David Byrne

Liam Carey reviews

David Byrne
The BBC Four Sessions: May 7th, 2004
Cover Album: Grown Backwards


This ain’t no party, this ain’t no disco, this ain’t no fooling around.

David Byrne disbanded Talking Heads more than a decade ago, and you could be forgiven for thinking that, well, he ain’t got time for that now. Pop’s a young man’s game, after all, and it’s been 20 years since the seminal Stop Making Sense concert film perfected his “herky jerky” offbeat persona. Yet, while the hair may now be silvery the spirit remains, to invoke another classic Heads lyric, same as it ever was.

London 2004. There’s a new album, Grown Backwards, to promote and the setting is typically unusual; the Union Chapel Hall in Islington. “Hey, beer in the pews!” Byrne exclaims by way of an endearingly self-conscious opening salvo. For such an exceptional lyricist, he is not a smooth conversationalist; the words hiccup out and each inter-song chat to the audience inevitably climaxes in mutual and awkward laughter. He may find himself in a beautiful church, with a beautiful career (oops, Heads-referencing again), but when the opening bars of Nothing But Flowers come in, and that familiar nasal whine does its thing, it could be a club in New York 1984. This is David Byrne, doing what only he does best.

And therein, to an extent, lies the dilemma for fans of Talking Heads and Byrne the solo artist. Even without the considerable input and presence of messrs Harrison, Frantz and Weymouth, numbers such as Life During Wartime, Once In A Lifetime and finale Road To Nowhere simply bring the house down. Newer material from 2001’s Look Into The Eyeball album (Like Humans Do, U.B. Jesus) has a feelgood warmth and can be classed as music that you can dance to, but still lacks the extra sharpness which characterised everything his former band once did. A special mention, too, for the sensational cover of I Wanna Dance With Somebody (yes, the Whitney one!) which Byrne hoped to approach “un-ironically” and help restore its status as a “great pop song”. Mission accomplished on both counts.

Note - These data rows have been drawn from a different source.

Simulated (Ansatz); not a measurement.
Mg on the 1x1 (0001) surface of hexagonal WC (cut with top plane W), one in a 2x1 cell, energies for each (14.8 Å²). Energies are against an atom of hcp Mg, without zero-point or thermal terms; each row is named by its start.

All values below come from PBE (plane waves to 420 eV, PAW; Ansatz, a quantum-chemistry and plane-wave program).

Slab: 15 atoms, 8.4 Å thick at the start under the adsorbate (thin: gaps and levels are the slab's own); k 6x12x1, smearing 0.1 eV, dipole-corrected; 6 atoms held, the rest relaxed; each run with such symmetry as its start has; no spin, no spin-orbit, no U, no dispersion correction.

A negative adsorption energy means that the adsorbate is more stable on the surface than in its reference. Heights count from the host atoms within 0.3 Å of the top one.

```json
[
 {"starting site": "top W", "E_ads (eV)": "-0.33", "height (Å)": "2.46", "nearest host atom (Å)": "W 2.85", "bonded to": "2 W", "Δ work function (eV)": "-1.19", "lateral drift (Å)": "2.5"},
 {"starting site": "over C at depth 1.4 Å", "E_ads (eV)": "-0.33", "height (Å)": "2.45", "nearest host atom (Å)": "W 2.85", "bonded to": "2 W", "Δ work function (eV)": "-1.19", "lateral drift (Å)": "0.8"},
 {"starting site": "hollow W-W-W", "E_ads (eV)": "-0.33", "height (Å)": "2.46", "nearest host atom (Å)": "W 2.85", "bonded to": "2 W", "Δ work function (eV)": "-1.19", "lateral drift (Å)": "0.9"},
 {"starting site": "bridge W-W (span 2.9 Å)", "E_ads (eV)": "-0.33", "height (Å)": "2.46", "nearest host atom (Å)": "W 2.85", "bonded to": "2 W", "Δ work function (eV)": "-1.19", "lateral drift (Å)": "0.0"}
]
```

Byrne’s vocal style, always something of an acquired taste, is not so suited to the ambitious interpretations of Uni Di Felice (a passage from La Traviata) or the handful of string-laden ballads from Grown Backwards that are faithfully and earnestly performed. They may be a rewarding creative experience for the man himself, but set against the selections from an illustrious back-catalogue they can be hard going at times.

Everyone probably knows a Talking Heads song, and quite a few would recognise the name or the face of their frontman. However, in 15 years of recording solo albums, of which Grown Backwards is the sixth studio effort proper, David Byrne has only returned to prominence on the one occasion; courtesy of Lazy, the inspired collaboration with X-Press 2 in 2002. It put him back in the UK Top 20 for the first time since 1986, and once again placed Byrne’s droll delivery in perfect surroundings, something which all the well-intentioned escapades into Latin music and studied skirting around on the edges of the mainstream could never quite manage.

Some tracks from Look Into The Eyeball deserve to stand alongside those by Taking Heads; The Accident and Revolution being particular solo-years highlights of the Union Chapel Hall show. Admittedly the setlist is weighted towards the past (both recent and not-so-recent), making it hard to judge the true merits of what little Grown Backwards material is aired, but rather than providing the inspiration to buy a copy of the new album (as I’d actually hoped would be the case), the experience has me immediately wanting to indulge myself in those wonderful Talking Heads CDs once more.